The game starts at an initial state s 1, and is played as follows. At each stage \( { t \in \mathbf{N} } \), each player \( { i \in N } \) chooses an action \( { a_i^t \in A_i(s^t) } \), receives the stage payoff \( { u_i(s^t,a^t) } \), where \( a^t = (a_i^t)_{i \in N} \), and the game moves to a new state \( { s^{t+1} } \) that is chosen according to the probability distribution \( { q(\cdot\mid s^t,a^t) } \).

A few comments are in order.

  1. 1.

    A stochastic game lasts infinitely many stages. However, the model also captures finite interactions (of length t), by assuming the play moves, at stage t, to an absorbing state with payoff 0 to all players.

  2. 2.

    In particular, by setting \( { t=1 } \), we see that stochastic games are a generalization of matrix games (games in normal form games in normal form), which are played only once.

  3. 3.

    Stochastic games are also a generalization of repeated games , in which the players play the same matrix game over and over again. Indeed, a repeated game is equivalent to a stochastic game with a single state.

  4. 4.

    Stopping games are also a special case of stochastic games. In these games every player has two actions in all states, continue and quit. as long as all players choose continue the stage payoff is 0; once at least one player chooses quit the game moves to an absorbing state.

  5. 5.

    Markov decision problems (see, e. g., [49]) are stochastic games with a single player.

  6. 6.

    The transition function q governs the evolution of the game. It depends on the actions of all players and on the current state, so that all the players influence the evolution of the game.

  7. 7.

    The payoff function u i of player i depends on the current state as well as on the actions chosen by all players. Thus, a player's payoff depends not only on that player's choice, but also on the behavior of the other players.

  8. 8.

    Though we refer to the functions \( { (u_i)_{i \in N} } \) as “stage payoffs”, with the implicit assumption that each player tries to maximize his payoff, in some applications these functions describe a stage cost, and then the implicit assumption is that each player tries to minimize his cost.

  9. 9.

    The action of a player at a given stage affects both his stage payoff and the evolution of the state variable, thereby affecting his future payoffs. These two, sometimes contradicting effects make the optimization problem of the players quite intricate, and the analysis of the game challenging.

  10. 10.

    The players receive a stage payoff at each stage. So far we did not mention how the players evaluate the infinite stream of stage payoffs that they receive, nor did we say what is their information at each stage: Do they observe the current state? Do they observe the actions of the other players? These issues will be discussed later.

  11. 11.

    The actions that are available to the players at each stage, the payoff functions, and the transition function, all depend on the current state, and not on past play (that is, past states that the game visited, and past actions that the players chose). This assumption is without loss of generality. Indeed, suppose that the actions available to the players at each stage, the payoff functions, and the transition function, all depend on past play, as well as on the current state. For every \( t\in \mathbf{N} \) let H t be the set of all possible histories of length t, that is, all sequences of the form \( (s^1, a^1, s^2, a^2, \ldots, s^t) \), where \( s^k \in S \) for every \( k=2,3,\ldots,t \), \( a^k = (a^k_i)_{i \in N} \) and \( a^k_i \) is an available action to player i at stage k, for every \( { k=1,2,\ldots,t-1 } \). Then the game is equivalent to a game with state space \( { H \mathrel{\mathop:}= \bigcup_{t \in \mathbf{N}} H_t } \), in which the state variable captures past play, and the state at stage t lies in H t . In the new game, the sets of available actions, the payoff function, and the transition function, depend on the current state rather than on all past play.

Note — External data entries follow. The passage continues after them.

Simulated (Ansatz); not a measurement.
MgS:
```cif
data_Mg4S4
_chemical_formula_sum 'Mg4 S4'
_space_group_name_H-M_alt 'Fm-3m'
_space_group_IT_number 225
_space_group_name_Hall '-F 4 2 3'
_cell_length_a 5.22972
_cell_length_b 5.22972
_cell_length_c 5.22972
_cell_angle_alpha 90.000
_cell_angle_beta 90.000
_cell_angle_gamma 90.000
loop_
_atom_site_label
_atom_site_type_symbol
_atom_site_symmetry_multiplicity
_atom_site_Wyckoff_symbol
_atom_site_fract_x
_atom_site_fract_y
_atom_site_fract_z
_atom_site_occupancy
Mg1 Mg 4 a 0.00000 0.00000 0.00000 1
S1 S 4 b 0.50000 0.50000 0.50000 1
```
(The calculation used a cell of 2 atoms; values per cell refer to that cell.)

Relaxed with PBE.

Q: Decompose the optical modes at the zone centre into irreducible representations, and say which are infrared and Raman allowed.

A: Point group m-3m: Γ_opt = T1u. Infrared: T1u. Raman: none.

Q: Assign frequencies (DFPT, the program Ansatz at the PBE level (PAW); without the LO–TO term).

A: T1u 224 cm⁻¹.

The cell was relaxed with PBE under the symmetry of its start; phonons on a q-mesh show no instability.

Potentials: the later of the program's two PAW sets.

The interested reader is referred to [20,42,72] for further reading on stochastic games. We now provide a few applications.

Example 1 (Capital Accumulation ([7,18,19,34,45]))

Two (or more) agents jointly own a natural resource or a productive asset; at every period they have to decide the amount of the resource to consume. The amount that is not consumed grows by a known (or an unknown) fraction. Such a situation occurs, e. g., in fishery: Fishermen from various countries fish in the same area, and each country sets a quota for its fishermen. Here the state variable is the current amount of resource, the action set is the amount of resource to be exploited in the current period, and the transition is influenced by the decisions of all the players, as well as possibly by the random growth of the resource.

Example 2 (Taxation ([14,48]))

A government sets a tax rate at every period. Each citizen decides at every period how much to work, and, from the total amount of money he or she has, how much to consume; the rest is saved for the next period, and grows by a known interest rate. Here the state is the amount of savings each citizen has, the stage payoff of a citizen depends on the amount of money that he consumed, on the amount of free time he has, and on the total amount of tax that the government collected. The stage payoff of the government may be the average stage payoff of the citizens, the amount of tax collected, or a mixture of the two.

Example 3 (Communication Network [58])

A single‐cell system with one receiver and multiple uplink transmitters share a single, slotted, synchronous classical collision channel. Assume that all transmitted packets have the same length, and require one time unit, which is equal to one time slot, for transmission. Whenever a collision occurs, the users attempt to retransmit their packets in subsequent slots to resolve collision for reliable communication.

Here a state lists all relevant data for a given stage: e. g., the number of packets waiting at each transmitter, or the length of time each has been waiting to be transmitted. The players are the transmitters, and the action of each transmitter is which packet to transmit, if any. The stage cost may depend on the number of time slots that the transmitted packet waited, on the number of packets that have not been transmitted at that period, and possibly on additional variables. The transition depends on the actions chosen by the players, but it has a stochastic component, which captures the number of new packets that arrive at the various transmitters during every time slot.

Example 4 (Queues [1])

Individuals that require service have to choose whether to be served by a private slow service provider, or by a powerful public service provider. This situation arises, e. g., when jobs can be executed on either a slow personal computer or a fast mainframe. Here a state lists the current load of the public and private service providers, and the cost is the time to be served.

The importance of stochastic games stems from the wide range of applications they encompass. Many repeated interactions can be recast as stochasticgames; the wide range of theoretical results that have been obtained provide insights that can help in analyzing specific situations and suggesting properbehavior to the participants. In certain classes of games algorithms that have been developed may be used to calculate such behavior.

Strategies, Evaluations and Equilibria

So far we have not described the information that the players have at each stage. In most of the chapter we assume that the players have completeinformation of past play; that is, at each stage t, they know the sequence \( { s^1,a^1,s^2,a^2,\ldots,s^{t} } \) of states that werevisited in the past (including the current state) and the actions that were chosen by all players. This assumption is too strong for most applications,and in the sequel we will mention the consequences of its relaxation.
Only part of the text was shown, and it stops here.